Will start it next week.

#3 Updated by Xiubo Li over 3 years ago

  • Status changed from New to In Progress

#4 Updated by Xiubo Li over 3 years ago

From the source code, the encoded filename length will be roughly increased to 4/3 of the original filename.

192 /**                            
193  * base64_encode() - base64-encode some bytes
194  * @src: the bytes to encode   
195  * @len: number of bytes to encode
196  * @dst: (output) the base64-encoded string.  Not NUL-terminated.
197  * 
198  * Encodes the input string using characters from the set [A-Za-z0-9+,].                                                              
199  * The encoded string is roughly 4/3 times the size of the input string.
200  * 
201  * Return: length of the encoded string
202  */                           

This will be filename presented from readdir() and it only take the ciphertext's first FSCRYPT_NOKEY_NAME_MAX bytes, which is offsetofend(struct fscrypt_nokey_name, sha256) == 157, to do the base64-encoding.

The ciphertext length will be:

 51 struct fscrypt_nokey_name {    
 52         u32 dirhash[2];        
 53         u8 bytes[149];         
 54         u8 sha256[SHA256_DIGEST_SIZE];      
 55 }; /* 189 bytes => 252 bytes base64-encoded, which is <= NAME_MAX (255) */

#5 Updated by Xiubo Li over 3 years ago

Hi Jeff,

One question:

Currently the ext4 will just store the ciphertext as the final filename to the disk, and the max length of the ciphertext will be equal to or larger than the original filename length, but both will less than NAME_MAX.

Because the ciphertext may contains the '\0' and '/', which are not printable. So for ceph, from your kclient patches, you're planing to use the base64-encoded text, which will be directly encoded from the raw ciphertext instead without making sha256 for ciphertext150~ciphertext[end], right ?

And if the filename length is large enough then the base64-encoded plaintext maybe "ciphertext_length * 4 / 3" > 255 bytes ?

In another word, for ceph the final filename on disk will be user-copied-filename --> ciphertext --> based64-encoded-plaintext. But the vfs will do present or lookup the filename as "struct fscrypt_nokey_name" form. So for ceph we must store both the "based64-encoded-plaintext" and the "struct fscrypt_nokey_name" form one.

Why must we store the based64-encoded-plaintext is because that it will be used to dencrypt to the normal filename back, while the "struct fscrypt_nokey_name" form couldn't, because the [150, end] bytes has been coverted to sha256.

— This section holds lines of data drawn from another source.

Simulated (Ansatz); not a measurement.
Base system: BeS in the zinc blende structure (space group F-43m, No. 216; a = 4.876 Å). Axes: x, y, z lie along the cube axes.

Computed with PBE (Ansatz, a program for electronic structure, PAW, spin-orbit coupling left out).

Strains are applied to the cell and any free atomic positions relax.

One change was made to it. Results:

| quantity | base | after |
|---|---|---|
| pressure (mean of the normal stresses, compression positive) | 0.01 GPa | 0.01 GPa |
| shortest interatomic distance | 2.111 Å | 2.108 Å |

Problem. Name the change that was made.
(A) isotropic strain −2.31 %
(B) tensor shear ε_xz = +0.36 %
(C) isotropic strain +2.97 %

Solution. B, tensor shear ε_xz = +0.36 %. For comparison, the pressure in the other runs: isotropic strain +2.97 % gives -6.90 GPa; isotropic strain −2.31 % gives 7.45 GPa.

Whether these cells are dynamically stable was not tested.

Is my understanding right ?

Thanks
BRs

#6 Updated by Xiubo Li over 3 years ago

For the 2nd approach, suggeset by Zheng, more detail in my mind is:

If we will store both the "based64-encoded-plaintext" and shortened/hashed names.

Such as for "/mnt/cephfs/mydir/" and there has a "file0" under it and its based64-encoded name is "6Lbbm78gId17Blle0Uwz+a6I2QiBQR8Zzzc6QWBTYm,JkVzr,BqsSD". We will tell MDSs to store both the file0's ciphertext's base64-encoded value and "6Lbbm78gId17Blle0Uwz+a6I2QiBQR8Zzzc6QWBTYm,JkVzr,BqsSD".

For readdir():

No matter the key is present or not. The readdir("mydir/") will always return dentries' "base64-encoded-plaintext" full-name from the MDS side. And then if the key is present, the kclient will base64-decode and dencrypt it back to normal name "file0", or it will just base64-decode it back to ciphertext and then covert it to "fscrypt_nokey_name" and then based64-encodes it to "6Lbbm78gId17Blle0Uwz+a6I2QiBQR8Zzzc6QWBTYm,JkVzr,BqsSD".

For ->lookup():

In case the key is present, kclient will do encrypt "file0" --> covert it to "fscrypt_nokey_name" form --> base64-encodes it to "6Lbbm78gId17Blle0Uwz+a6I2QiBQR8Zzzc6QWBTYm,JkVzr,BqsSD", and then tell MDS to search "6Lbbm78gId17Blle0Uwz+a6I2QiBQR8Zzzc6QWBTYm,JkVzr,BqsSD" dentry in "/mydir/".

In case the key is absent, we can use the "6Lbbm78gId17Blle0Uwz+a6I2QiBQR8Zzzc6QWBTYm,JkVzr,BqsSD" directly.

With this apporach there is no extra work to do in MDS side if the names are long. And the maxlen of the shortened/hashed names will be 254. All the extra work for long names will be in kclient side.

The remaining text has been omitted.